Bosco Ntaganda’s impeding testimony at the International Criminal Court (ICC) has put into focus some contentious issues related to the protocols under which an accused person may testify in their own defense. Issues under contention include whether the court’s witness preparation procedures should apply to the accused and prosecution proposals to prohibit communication between the accused and his lawyers for the duration of his testimony and to restrict defense witnesses from following Ntaganda’s testimony in “any manner.”
On May 17, 2017, judges granted a defense request for Ntaganda to testify in his own defense, with his testimony expected to last for up to six weeks starting June 14. The former rebel leader has been on trial at the ICC since September 2015 over war crimes and crimes against humanity allegedly committed by himself and his Union of Congolese Patriots (UPC) soldiers during ethnic conflict in Congo’s Ituri province in 2002 and 2003.

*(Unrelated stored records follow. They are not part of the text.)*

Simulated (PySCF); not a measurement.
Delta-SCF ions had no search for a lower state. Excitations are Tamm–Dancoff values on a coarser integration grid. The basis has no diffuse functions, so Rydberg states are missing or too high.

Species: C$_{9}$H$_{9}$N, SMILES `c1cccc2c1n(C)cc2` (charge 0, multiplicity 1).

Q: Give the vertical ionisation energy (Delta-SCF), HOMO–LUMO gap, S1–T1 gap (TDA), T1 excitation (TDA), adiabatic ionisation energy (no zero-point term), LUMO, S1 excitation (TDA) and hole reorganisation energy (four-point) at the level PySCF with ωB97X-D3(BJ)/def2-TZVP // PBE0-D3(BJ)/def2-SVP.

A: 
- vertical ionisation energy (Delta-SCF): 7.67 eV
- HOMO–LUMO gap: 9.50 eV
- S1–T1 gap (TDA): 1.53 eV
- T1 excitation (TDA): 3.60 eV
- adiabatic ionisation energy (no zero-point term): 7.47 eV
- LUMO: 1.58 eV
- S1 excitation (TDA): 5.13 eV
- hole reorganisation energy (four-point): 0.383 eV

In a May 26 application to judges, the prosecution argued that it was necessary to put in place various safeguards prior to Ntaganda taking the stand in order to ensure the integrity of proceedings and to avoid him directly or indirectly influencing the testimony of other defense witnesses.
However, in oral submissions on Tuesday, May 31, lead defense counsel Stéphane Bourgon took issue with the prosecution’s suggestion that the defense’s preparation sessions with Ntaganda should be recorded and preparation logs and notes disclosed. He noted that consultations between Ntaganda and his lawyers are protected by attorney-client privilege.
Regarding the prosecution’s request to prohibit communications between Ntaganda and the defense team for the duration of his testimony, Bourgon maintained that the accused’s fundamental rights, including consultation with counsel “at any stage of the proceedings,” must be respected.
“In cases before this court where an accused decided to testify, communications between the accused and the defense were not suspended,” stated Bourgon. “We thus request the chamber to authorize consultations between [the] accused and the defense in all phases of his testimony,” he added.
As per the court’s rules and procedures, contact between a witness and the calling party is restricted from the time the witness begins to testify until the end, except for contact in court during questioning. Witnesses are also forbidden from discussing their testimony with anyone for the duration of their appearance before the court. The prosecution contends that there is no reason why the prohibition on discussing testimony with anyone should not be issued to Ntaganda.
In his submissions, Bourgon cited jurisprudence in the trial of Germain Katanga and Mathieu Ngudjolo Chui as well as trials at the International Criminal Tribunal for the former Yugoslavia (ICTY). In those trials, he said, judges ruled that an accused cannot be considered a witness, and the application of certain witness rules to accused persons would be “incompatible” with their rights.
Meanwhile, the prosecution also requested judges to order the defense to instruct its witnesses scheduled to appear after Ntaganda has testified, not to follow his testimony, either by listening or watching proceedings online, or attending court in person. Bourgon said that it was “not practical” for the defense to take such measures for the over 100 witnesses it has lined up.
Stressing that the accused had the right to a public trial, Bourgon submitted, “Whether a witness decides to watch proceedings is up to them, as to anyone in the public.” He stated that Ntaganda intends to testify mostly in open session and dismissed prosecution suggestions that parts of Ntaganda’s testimony be heard in closed session to avoid the possibility of upcoming defense witnesses being influenced by his account.
Only one defense witness has so far testified since the opening of the defense case on Monday this week. Although both Katanga and Ngudjolo testified in their own defense, they took the stand after their witnesses had testified towards the end of their trial.
Nonetheless, defense lawyers agreed with prosecution assertions that the list of documents to be relied on during cross-examination not be discussed with Ntaganda. However, Bourgon stated that the prosecution’s disclosure obligations for all documents must apply so that “Ntaganda is not taken by surprise” with questions on undisclosed material. The defense also agreed with the prosecution’s request that Ntaganda answers all questions put to him once his testimony commences.
“In this regard, having waived his right to remain silent, Ntaganda is in the same position as other witnesses and understands that any and all of his answers will be considered by judges,” explained Bourgon.
The prosecution has also asked judges to prohibit Ntaganda from discussing his testimony with any non-privileged contacts during the course of his testimony and to order the defense to provide the list of items that it intends to discuss with the accused during its examination-in-chief 10 days before the start of his testimony.
The decision on the prosecution’s application is expected over the coming days. Hearings in the trial are scheduled to resume on June 14, 2017.